Sermon preached by the Rev. Jeanne Roddick

Good Friday – it’s hard to think of what's "good" about the pain and humiliation and suffering that Jesus endured on this day.

Rather than dwell on these things many are tempted to rush ahead to the joy of Easter morning.

But I have met many, people for whom Good Friday and Jesus suffering on the cross has brought profound consolation.

And reflecting on what was different between those people consoled by Good Friday and those who want to rush past it, I have come to this conclusion: Good Friday is a day when those who suffer in this life enter into the mystery of God's suffering with them.

Because of Good Friday they understand that God knows the suffering of those who can read with integrity and from their own experience the "suffering servant" passages from Isaiah as their story, and the Psalms of lament as their songs.

God knows the suffering of the poor, of refugees and the displaced, of those who live in fear in occupied territories, of those who constantly feel vulnerable to economic, political, and military forces beyond their control, or even the control of their whole family or village or perhaps even nation.

God knows the suffering of the hungry and the outcast, of those taken advantage of because the world sees them as weak.

God knows the grief of the grieving, and the pain of betrayal at the hands of those from whom you would expected loyalty.

God knows the distress that just might be the hardest of all to bear: the terrible loneliness of one who is suffering and who feels torn from or abandoned by everyone who might provide consolation - even God himself. God doesn’t just understand, He knows the pain and the anguish that people suffer because He suffered it in the person of Jesus.

Our God naked on the cross, put there by fellow human beings whose humanity has been twisted by hatred and violence is an everlasting sign for poor, suffering, and vulnerable people that says: I know how you feel. This is not just a well-intentioned "I feel your pain" spoken by someone who offers comfort; it's not just a pious version of "I've been there, and I remember just how terrible it was" - expressing relief as much as anything else on the speaker's part that it's now over.
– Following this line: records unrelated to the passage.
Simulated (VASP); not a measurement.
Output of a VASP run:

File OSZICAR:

The broken body of Christ on the cross is representative of God's eternal character. God was and is and always will be until the day when every tear is wiped from people’s eyes and sorrow and death shall be no more present with, and one with those who suffer. I am reminded about the story Eli Wiesel, a Jewish Holocaust survivor, told about an event in the Nazi concentration camp where he was imprisoned when all the inmates were assembled and forced to witness the hanging of three prisoners. Two of the men died quickly. The third victim, a boy, was so light that he remained writhing at the end of the rope for half an hour. As the prisoners watched the boy’s slow death in horror, Wiesel heard a gruff voice behind him ask “Where is He? Where is God?” And Wiesel felt himself answer in his heart, “He is here, hanging from this gallows.”

Strength and power and faith can be reinforced by the knowledge that God is in the midst of all human suffering. Jesus taught this by his words and actions in the weeks before he set his face towards Jerusalem. He said that the poor, the meek, the merciful, the peacemakers, and those who were hated and reviled and persecuted were blessed, and honoured by God; he spoke out against the rich and the comfortable and to the elite of Jerusalem at whose mercy he was, and found none.

Many people in this world have been taught from before they could speak to fear anything and anyone who might remind them of their vulnerability to illness, to age, to misfortune, to grief, to loneliness, to death. But the events of Good Friday show that in these things we can closely identify with the aching cry of our suffering God who was the Word made Flesh and asks us to be the same.

Reflecting on the events of Good Friday theologian Henri Nouwen said this: “It was a terrible scene yet one permeated with a haunting beauty which came forth from the magnificent love of His Heart. His crucified figure silhouetted against a darkening sky is the everlasting reminder that to live is to love and that to love involves not only joy but also suffering.”

In the darkest moments, against the apparent futile pain of the world the cross of Christ Jesus allows us to enter into the mystery of a suffering God hanging on a cross upheld not by the cruel nails but by His own great love for humanity. The God of the Gospel is not a lofty, unfeeling God. The God of the Gospel is the God who was with Christ to the very end, the One who knows pain from personal experience.

The full meaning of that word Emmanuel, which we use in our Christmas carols, was lived out in Jesus’ death at the place called Golgotha. This God of Good Friday is the God of all sufferers whether they know it or not. In the words of poet Edward Shillito:

The other gods were strong;

but thou wast weak;

They rode but thou didst stumble to a throne.

But to our wounds only God’s wounds

can speak.

And not a god has wounds but thou alone.

But to our wounds only God’s wounds can speak?

Today is Good Friday. Not Black Friday. Love outweighs the evil. Purpose surpasses the futility.

Please do not think for one moment that I understand it all. I don’t, and never will in this life. I cannot understand why God has left the door open for evil, or why God permits suffering to continue. One thing I do know: God was in Christ on the cross. God not only sympathised with the victims of cruelty, God became a victim, and still identifies with every victim around the world. Where some see only despair, God’s gives amazing grace. God is with all who suffer with every victim with all who are afraid that they may know and see Him as the suffering, dying, and living God and let Him be the source of their life as they share pain and suffering and sorrow and hope however and wherever and with whoever they can.

May it be so in all of our lives. Amen.